Demand forecasting in retail industry

How does demand forecasting help with decision-making in the retail industry?


How does demand forecasting help with decision-making in the retail industry?

How demand forecasting helps with decision-making in retail industry?

The main element to every thriving and evolving retail business is demand forecasting—one of the easiest methods to maximize profit and boost customer satisfaction. A retail industry’s main aim is to sell the goods or services directly to the consumer; therefore, it is crucial to focus on the most impactful ways to meet the consumer demands. 

What is demand forecasting, and how does demand forecasting contribute to growing retail business and consumer decision-making process? This article below will explain demand forecasting methods and how it helps the retail industry’s decision-making process.

1. What is a demand forecasting?

To understand what is demand forecasting is, first, we need to learn both words separately. Demand is a concept that refers to the eagerness of the consumer to buy a product or to use services at a specific price. Forecasting is an analytical process that uses existing data to predict future performance. Thus, demand forecasting in retail refers to developing a process of forecasting the future demand of products in the market during a specified period. The demand forecasting objectives are to help the retailers understand when the peak sales times will hit so that they can stock the inventory enough to satisfy the consumer’s demand and prepare them to handle the load.

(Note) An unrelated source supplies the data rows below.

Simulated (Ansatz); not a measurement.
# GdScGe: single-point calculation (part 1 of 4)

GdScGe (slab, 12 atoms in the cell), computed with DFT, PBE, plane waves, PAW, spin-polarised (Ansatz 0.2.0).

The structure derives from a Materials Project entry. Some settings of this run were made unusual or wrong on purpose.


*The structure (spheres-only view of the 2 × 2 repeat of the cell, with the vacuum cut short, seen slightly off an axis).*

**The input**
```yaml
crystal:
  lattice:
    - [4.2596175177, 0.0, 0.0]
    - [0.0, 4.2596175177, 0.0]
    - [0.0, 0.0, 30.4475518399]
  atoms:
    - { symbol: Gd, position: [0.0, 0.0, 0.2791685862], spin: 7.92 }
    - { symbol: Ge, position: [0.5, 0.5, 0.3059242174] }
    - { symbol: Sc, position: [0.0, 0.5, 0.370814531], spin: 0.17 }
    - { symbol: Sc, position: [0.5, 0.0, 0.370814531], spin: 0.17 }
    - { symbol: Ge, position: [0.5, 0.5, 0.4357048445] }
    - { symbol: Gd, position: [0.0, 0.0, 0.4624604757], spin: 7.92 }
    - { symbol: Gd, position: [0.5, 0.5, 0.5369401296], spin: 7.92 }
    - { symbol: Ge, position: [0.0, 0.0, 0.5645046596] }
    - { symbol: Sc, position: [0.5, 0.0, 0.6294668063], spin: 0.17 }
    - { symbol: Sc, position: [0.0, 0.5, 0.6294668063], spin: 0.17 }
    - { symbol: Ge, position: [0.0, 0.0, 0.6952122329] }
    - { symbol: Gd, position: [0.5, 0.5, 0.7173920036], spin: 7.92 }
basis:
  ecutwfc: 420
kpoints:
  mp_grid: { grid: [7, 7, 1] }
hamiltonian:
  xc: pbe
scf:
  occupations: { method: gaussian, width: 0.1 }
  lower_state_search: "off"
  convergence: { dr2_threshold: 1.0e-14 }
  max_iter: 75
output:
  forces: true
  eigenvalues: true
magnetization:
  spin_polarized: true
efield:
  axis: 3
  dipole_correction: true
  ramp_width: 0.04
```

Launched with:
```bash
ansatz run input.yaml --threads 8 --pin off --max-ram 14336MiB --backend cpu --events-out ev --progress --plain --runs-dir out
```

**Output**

2. What are the demand forecasting uses and techniques?

The need for demand forecasting is increasing day by day because the retail business is growing and its competitors. Forecasting can vary from one retailer to another according to their nature of the business, the products they sell, and the factors affecting their business.
To deal with such factors, two techniques have been developed to help the retailers forecast their business in the future — Qualitative and Quantitative Methods of demand forecasting.

  • Qualitative methods of demand forecasting

The qualitative forecasting method is a calculation methodology that practices expert opinions from different departments rather than the mathematical analysis method. 

It entirely relies on expert business consultant’s knowledge to shed light and provide insight into future outcomes. Qualitative forecasting helps the retail industry owners think open-mindedly according to the market demand without any numerical limitations. 

There are two common ways to carry out qualitative forecasting — Consumer Survey and Delphi method of demand forecasting.

In consumer surveys, the retailers perform the market study by design the questions polls to get a better insight of what the consumer needs and whether the products they are selling will hold a future in the presence of strong competitors or not. 

The Delphi method relies more on assumptions from a group of experts who contribute to the forecasting task. The suggestion can carry between five to twenty-panel members who have diverse experience in particular industries on which the forecasting is to be made. 

  • Quantitative methods of demand forecasting

The quantitative method is a statistical plan of forecasting that uses past numerical data to predict future events. The quantitative approach is considered one of the easiest ways of prediction because it is based on the underlying past information. 

Quantitative methods carry two types of analysis methods that predict the future — Time-series analysis and associative analysis.

In time-series analysis, it compares the past few year’s data to get the pattern and a clear sense of whether the product has grown or not.

For example, a small retailer deals in the socks business for three years and wants to forecast the 2021 business plan. He could use the last two years, i.e., 2019 and 2020 moving average. If in 2019 there were 2000 pairs of socks sale and in 2020 it grows to 4000 pairs of socks, then in 2021 the sale could get in between 5000–6000 pairs. 

The associative analysis collects the several period’s data based on the historical relationship between independent and dependent variables. The associative analysis is a collective data research method, time analysis, and market research to have forecast results. It generally takes several months to get the result.


Forecasting is half an art and half-mathematical solution that addresses the problem and provides valuable information for future business. Demand forecasting involves a lot of time and effort. If the demand forecast is inaccurate, it involves a considerable risk and can crush the business in no time. Therefore it is necessary to have pieces of accurate information’s to get help the business flourish. It is advisable to invest in forecasting software to reduce the hours and efforts on manual data collections.